Operational limit to avoid liquid refrigerant carryover
Abstract
A refrigerant system comprising a compressor, a condenser, an electronic expansion valve, and an evaporator is controlled in a normal operating mode to meet moderate cooling loads; however, when the load approaches that which is sufficient to induce liquid refrigerant carryover from the evaporator to the compressor, the system is controlled in a capped operating mode to limit a certain thermodynamic variable rather than controlled to meet the high load. In the normal mode, the compressor and/or the expansion valve might be controlled in response to the amount of superheat of the refrigerant leaving the evaporator or the level of liquid refrigerant in the evaporator. In the capped operating mode, the compressor and/or the expansion valve might be controlled to limit a variable such as the compressor's capacity, the saturated pressure or dynamic pressure of the refrigerant entering the compressor, or the refrigerant's mass flow rate.
Claims
exact text as granted — not AI-modified1. A method of controlling a refrigerant system to meet a cooling load that can vary from a range of lower loads to a higher load, wherein the system includes a compressor that forces refrigerant in series through an expansion valve, an evaporator, and the compressor, the method comprising: monitoring a primary thermodynamic variable associated with the refrigerant system; monitoring a secondary thermodynamic variable associated with the refrigerant system; establishing a limit for the secondary thermodynamic variable; comparing the secondary thermodynamic variable to the limit to create a comparison; based on the comparison, selectively operating the refrigerant system in a normal operating mode and a capped operating mode; when operating the refrigerant system in the normal operating mode, controlling at least one of the compressor and the expansion valve in response to the primary thermodynamic variable so that the refrigerant system can address the cooling load within the range of tower loads; and when operating the refrigerant system in the capped operating mode, controlling at least one of the compressor and the expansion valve in response to the secondary thermodynamic value so that the refrigerant system can at least partially address the cooling load at the higher load, wherein the refrigerant system continues operating but does so at a restricted capacity that can help prevent the refrigerant from being carried over in a liquid state from the evaporator into the compressor when the refrigerant system is subject to the higher load.

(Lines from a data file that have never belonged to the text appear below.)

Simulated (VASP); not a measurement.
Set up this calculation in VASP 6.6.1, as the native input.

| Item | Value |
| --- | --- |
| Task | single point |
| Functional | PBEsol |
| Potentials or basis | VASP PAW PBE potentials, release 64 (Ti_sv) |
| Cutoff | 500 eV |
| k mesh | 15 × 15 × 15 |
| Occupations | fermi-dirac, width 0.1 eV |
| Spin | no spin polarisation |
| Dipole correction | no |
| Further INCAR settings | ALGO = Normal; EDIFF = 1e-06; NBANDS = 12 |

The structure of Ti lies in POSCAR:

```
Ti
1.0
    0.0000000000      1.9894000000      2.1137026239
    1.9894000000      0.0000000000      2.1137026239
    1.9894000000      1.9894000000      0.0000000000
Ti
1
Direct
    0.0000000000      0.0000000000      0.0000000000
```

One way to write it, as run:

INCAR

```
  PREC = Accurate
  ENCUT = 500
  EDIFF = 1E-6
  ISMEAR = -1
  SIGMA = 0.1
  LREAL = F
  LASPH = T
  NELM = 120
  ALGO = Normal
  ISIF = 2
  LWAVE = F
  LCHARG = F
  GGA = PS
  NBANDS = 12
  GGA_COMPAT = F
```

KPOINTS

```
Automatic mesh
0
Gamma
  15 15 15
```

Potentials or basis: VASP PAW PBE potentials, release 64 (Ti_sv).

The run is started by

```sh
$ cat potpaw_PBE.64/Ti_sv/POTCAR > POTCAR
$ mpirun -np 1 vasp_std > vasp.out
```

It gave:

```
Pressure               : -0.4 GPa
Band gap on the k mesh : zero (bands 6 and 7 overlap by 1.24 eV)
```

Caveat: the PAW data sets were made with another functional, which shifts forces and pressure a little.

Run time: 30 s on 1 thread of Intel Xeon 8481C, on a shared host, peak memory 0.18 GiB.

2. The method of claim 1 , wherein the primary thermodynamic variable is either a level of liquid refrigerant in the evaporator, or a level of superheat of the refrigerant flowing from the evaporator to the compressor.
3. The method of claim 2 , wherein the secondary thermodynamic variable is substantially constant when the refrigerant system is in the capped operating mode.
4. The method of claim 2 , wherein the secondary thermodynamic variable is a pressure of the refrigerant generally upstream of the compressor and downstream of the expansion valve.
5. The method of claim 4 , wherein the pressure is a saturated pressure at a measured refrigerant temperature.
6. The method of claim 4 , wherein the pressure is a dynamic pressure.
7. The method of claim 6 , wherein the dynamic pressure is determined based at least partially on a volumetric displacement of the compressor and an operating speed of the compressor.
8. The method of claim 6 , wherein the dynamic pressure is determined based at least partially on a volumetric displacement of the compressor, an operating speed of the compressor, and an internal cross-sectional area of a suction line that conveys the refrigerant from the evaporator to the compressor.
9. The method of claim 6 , wherein the dynamic pressure is determined based at least partially on a volumetric displacement of the compressor, an operating speed of the compressor, and a density value of the refrigerant entering the compressor.
10. The method of claim 6 , wherein the dynamic pressure is determined based at least partially on a mass flow rate of the refrigerant.
11. The method of claim 6 , wherein the dynamic pressure is determined based at least partially on a mass flow rate of the refrigerant and an internal cross-sectional area of a suction line that conveys the refrigerant from the evaporator to the compressor.
12. The method of claim 6 , wherein the dynamic pressure is determined based at least partially on a mass flow rate of the refrigerant and a density value of the refrigerant entering the compressor.
13. The method of claim 12 , wherein the density value is at least partially based on a pressure of the refrigerant flowing from the evaporator to the compressor.
14. The method of claim 1 , further comprising: monitoring a pressure drop across the expansion valve; monitoring an operating position of the expansion valve; and determining the mass flow rate based at least partially on the pressure drop and the operating position of the expansion valve.
15. The method of claim 1 , wherein the secondary thermodynamic variable is a mass flow rate of refrigerant.
16. The method of claim 15 , further comprising: monitoring a pressure drop across the expansion valve; monitoring an operating position of the expansion valve; and determining the mass flow rate based at least partially on the pressure drop and the operating position of the expansion valve.
17. The method of claim 1 , wherein the secondary thermodynamic variable is a dynamic pressure of the refrigerant as the refrigerant flows from the evaporator into the compressor.Cited by (0)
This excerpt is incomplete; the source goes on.